Lecture 11: HashSets and TreeSets

Welcome

Announcements

Reminder: Next Monday is a holiday; next Tuesday is a “UMass Monday”, so you’ll follow Monday’s schedule. For this class, it means lab but no lecture. It also means Monday office hours – in particular, I won’t have office hours on Tuesday next week, as I am also doing a Monday schedule.

DTA / COTA, very important for faculty and TAs:

https://www.umass.edu/ctl/distinguished-teaching-award

https://www.cics.umass.edu/awards-programs#COTA (and similar for other colleges, google “UMass COTA” and the college name to find it)

More on hash tables

Last class we talked about hash tables, which are the data structure that’s used to implement HashSets in Java. We started with the idea of an infinite array and a way to “uniquely” position objects into that array via hashCode(), and then refined that intuition to deal with the real-world constraints of non-infinite arrays and imperfectly unique hash codes.

Of course, if we have a hash table that’s too small, or a hash code method that doesn’t, in the words of the Java doc, “as much as is reasonably practical, … return distinct integers for distinct objects”, then everything ends up in just one or two lists and performance is bad.

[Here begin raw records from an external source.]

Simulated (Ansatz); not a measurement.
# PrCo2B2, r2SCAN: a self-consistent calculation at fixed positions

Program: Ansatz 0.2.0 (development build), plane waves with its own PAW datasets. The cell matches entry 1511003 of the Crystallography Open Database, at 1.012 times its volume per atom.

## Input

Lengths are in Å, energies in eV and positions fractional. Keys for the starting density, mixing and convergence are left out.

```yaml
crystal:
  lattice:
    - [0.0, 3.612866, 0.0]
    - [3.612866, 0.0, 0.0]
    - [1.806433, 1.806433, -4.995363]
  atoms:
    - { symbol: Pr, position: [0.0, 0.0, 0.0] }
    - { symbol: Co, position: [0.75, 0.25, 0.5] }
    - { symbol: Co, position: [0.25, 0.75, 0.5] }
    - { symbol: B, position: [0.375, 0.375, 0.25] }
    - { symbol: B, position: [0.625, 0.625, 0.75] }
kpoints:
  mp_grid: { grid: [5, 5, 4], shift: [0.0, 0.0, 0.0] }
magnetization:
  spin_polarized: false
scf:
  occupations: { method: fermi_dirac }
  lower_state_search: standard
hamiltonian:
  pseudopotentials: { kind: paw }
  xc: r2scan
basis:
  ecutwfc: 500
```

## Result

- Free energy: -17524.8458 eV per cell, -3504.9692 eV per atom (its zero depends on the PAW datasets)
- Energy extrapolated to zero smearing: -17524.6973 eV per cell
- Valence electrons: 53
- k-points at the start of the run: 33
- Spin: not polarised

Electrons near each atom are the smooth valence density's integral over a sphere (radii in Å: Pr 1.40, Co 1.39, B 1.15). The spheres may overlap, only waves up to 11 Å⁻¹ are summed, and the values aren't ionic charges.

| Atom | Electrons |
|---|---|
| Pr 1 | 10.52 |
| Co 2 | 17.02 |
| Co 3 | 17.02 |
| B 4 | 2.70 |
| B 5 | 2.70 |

So it’s critical to write a hashCode method that works. And recall the contract: it should two objects’ hashCode should produce the same value if the two objects are equals. How might we do this?

Writing a hashCode method

Just like when we wrote our equals method, we have to consider what instance variables comprise this object’s identity. What makes it unique from other objects? Let’s consider a version of our PostalAddress:

public class PostalAddress {
	public final String name;
	public final int number;
	public final LocalDateTime created;
	public PostalAddress(String name, int number) {
		this.name = name;
		this.number = number;
		created = LocalDateTime.now();
	}
}

Note that this has a created variable, but let’s say we don’t care about it when checking equality. Therefore we don’t care about it when returning a hashCode, either. So how can we return a hashCode that’s valid? One option is to just return an int:

In-class exercise

public int hashCode() {
	return 1;
}

Valid hash code? Good hash code?

That’s a terrible idea. We want it to depend upon the things that our equals method might depend upon. What are those? name and number. How might we create a hashCode on that basis? number is already an int. Can we get an int out of a String? Lots of methods return int. You can imagine all sorts of convoluted methods that might involve summing up the integer value of the characters stored in the string, and some of these would probably work great. You know what else would work great? The String’s hashCode method. So you might write:

public int hashCode() {
	return number + name.hashCode();
}

as a decent (though maybe not optimal) method. It turns out you need to know a tiny bit of number theory to understand why this isn’t the best option; when you get to either 250 or 311 I guarantee you’ll learn first-hand. But for now, know that this is OK, but not great.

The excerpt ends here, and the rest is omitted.